Implement component (GREEN phase)

Step 3: Visual Verification (MANDATORY)

3.1: Take Screenshot

Prefer element-level over full-page:

// ✅ GOOD: Element-level (less noise)
await expect(page.locator('.checkout-form'))
  .toHaveScreenshot('checkout-form.png');

// ❌ BAD: Full page (too much noise)
await expect(page).toHaveScreenshot('entire-page.png');

3.2: DevTools Verification

BEFORE claiming UI works:

Open DevTools Console:
- Press F12 or Cmd+Option+I
- Click "Console" tab
- Refresh page

Verify NO errors:

✅ GOOD: Console is empty (or only expected logs)
❌ BAD: Red errors visible
❌ BAD: Yellow warnings visible (unless documented)

Take Console Screenshot:
- Screenshot showing clean console
- Include in completion evidence
Check Network Tab:
- Click "Network" tab
- Refresh page
- Verify expected requests made
- Verify no failed requests (red)
Test Responsive Breakpoints:
- Mobile: 375x667 (iPhone SE)
- Tablet: 768x1024 (iPad)
- Desktop: 1920x1080

3.3: Compare Against Baseline

IF baseline exists:

// Test runs, Playwright compares screenshots
// IF different: Test fails with diff image

Review diff image:

Green pixels: New content
Red pixels: Removed content
Yellow pixels: Changed content

Decision tree:

Are differences intentional?
├─ YES → Update baseline, document why
└─ NO → Fix regression, re-run test

IF no baseline:

First run generates baseline
Visually review screenshot
Verify it looks correct
Commit baseline image to git

Step 4: Baseline Management

Baseline files:

tests/
  screenshots/
    checkout-form.png           ← Baseline
    checkout-form-diff.png      ← Diff (if different)
    checkout-form-actual.png    ← Actual (if different)

When to update baseline:

✅ Intentional UI changes
✅ Design system updates
✅ After reviewing and approving diff
❌ NEVER: To make test pass without reviewing
❌ NEVER: Because "it looks fine to me"

Updating baseline:

# Review diff first!
# If intentional, update baseline:
npm test -- --update-snapshots

# Or Playwright specific:
npx playwright test --update-snapshots

Framework-Agnostic Patterns

Playwright (Recommended)

test('visual regression', async ({ page }) => {
  await page.goto('/checkout');

  // Element-level screenshot
  await expect(page.locator('.checkout-form'))
    .toHaveScreenshot('checkout-form.png', {
      maxDiffPixels: 100, // Allow minor differences
    });
});

Puppeteer

test('visual regression', async () => {
  const browser = await puppeteer.launch();
  const page = await browser.newPage();
  await page.goto('http://localhost:3000/checkout');

  const element = await page.$('.checkout-form');
  await element.screenshot({ path: 'checkout-form.png' });

  // Compare manually or use Percy/Chromatic
  await browser.close();
});

Cloud Solutions (Optional)

Chromatic: Cloud visual testing with Storybook
Percy: Cross-browser screenshot comparison
LambdaTest SmartUI: AI-powered visual testing

When to Use Visual Testing

YES (visual tests appropriate):

Layout changes detection
CSS regression prevention
Cross-browser rendering verification
Design system component verification
Responsive design validation

NO (use other test types):

Dynamic content (timestamps, random data)
Third-party widgets (ads, analytics)
Content that changes frequently
Animations mid-transition (unless testing specific frame)
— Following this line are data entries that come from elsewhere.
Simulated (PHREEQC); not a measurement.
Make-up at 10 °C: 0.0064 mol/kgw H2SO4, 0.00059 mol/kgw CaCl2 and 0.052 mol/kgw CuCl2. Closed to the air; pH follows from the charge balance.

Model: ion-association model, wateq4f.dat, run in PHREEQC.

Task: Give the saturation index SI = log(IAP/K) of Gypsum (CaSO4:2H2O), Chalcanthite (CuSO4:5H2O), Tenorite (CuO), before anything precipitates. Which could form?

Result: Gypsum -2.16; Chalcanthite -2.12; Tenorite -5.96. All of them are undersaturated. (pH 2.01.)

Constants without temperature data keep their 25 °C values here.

Configuration Best Practices

// playwright.config.ts
export default defineConfig({
  expect: {
    toHaveScreenshot: {
      maxDiffPixels: 100,        // Allow minor rendering differences
      threshold: 0.2,            // 20% threshold for pixel differences
      animations: 'disabled',    // Disable animations for stability
    },
  },
});

Mandatory Verification Checklist

BEFORE claiming UI work complete:

Visual Verification

Screenshot taken for all changed UI elements
Screenshot compared against baseline (if exists)
Differences reviewed and determined intentional/regression
Baseline updated if changes intentional

DevTools Verification

DevTools Console opened
Console shows NO errors (0 red messages)
Console shows NO warnings (or warnings documented)
Console screenshot taken and included in evidence

Network Verification

DevTools Network tab opened
Expected API calls made
No failed requests (no red in network tab)
Response data correct

Responsive Verification

Tested mobile breakpoint (375x667)
Tested tablet breakpoint (768x1024)
Tested desktop breakpoint (1920x1080)

If ANY checkbox unchecked: UI work is NOT complete.

Evidence Requirements

When claiming UI work complete, provide:

Screenshot evidence:

Screenshot: checkout-form.png (baseline)
[Attach screenshot]

Changes: Intentional (updated button styling)
Baseline updated: YES

DevTools Console evidence:

Console verification:
[Screenshot showing empty console]

Errors: 0
Warnings: 0

Network evidence (if API calls):

Network verification:
[Screenshot showing successful requests]

Expected requests: ✓ GET /api/products
Failed requests: 0

Red Flags - STOP IMMEDIATELY

If you catch yourself:

Claiming "looks good" without screenshots
Skipping DevTools verification
Updating baseline without reviewing diff
Taking full-page screenshots for component changes
Proceeding with console errors visible
Not testing responsive breakpoints

THEN:

STOP immediately
Complete all verification steps
This is not optional

Integration with Other Skills

Combines with:

practicing-tdd: Visual tests follow TDD cycle
verifying-before-completion: Visual verification required
frontend-accessibility-verification: Check a11y after visual verification

Common Rationalizations

Rationalization	Counter
"I can see it looks good"	Your eyes aren't regression tests. Take screenshot.
"It's a small change"	Small changes cause visual regressions. Screenshot required.
"I'll check it in the browser"	Browser check ≠ automated verification. Take screenshot.
"Console errors don't affect appearance"	Errors indicate bugs. Fix before claiming complete.
"Full page screenshot is easier"	Element screenshots catch actual changes. Be specific.

Example Session

Agent: "I'm implementing a checkout form component."

[Uses frontend-visual-regression-testing skill]

1. Write test expecting checkout form renders
2. Take screenshot of component → baseline
3. Run test → PASS (baseline generated)
4. Refactor CSS for better spacing
5. Run test → FAIL (screenshot different)
6. Review diff → Intentional (better spacing)
7. Update baseline
8. Open DevTools console → 0 errors
9. Take console screenshot
10. Test responsive breakpoints → All look correct
11. Provide evidence in completion message:
    - checkout-form.png (baseline)
    - Console screenshot (0 errors)
    - Responsive screenshots (mobile/tablet/desktop)

"Checkout form complete. Visual regression test passing.
Console clean. Responsive breakpoints verified."

References

Playwright screenshot comparison: https://playwright.dev/docs/test-snapshots
Testing Library philosophy: Test user-visible behavior
Modern frontend testing (2024-2025 practices)

Remember: NO UI CHANGES WITHOUT VISUAL VERIFICATION. Screenshots are evidence, not optional.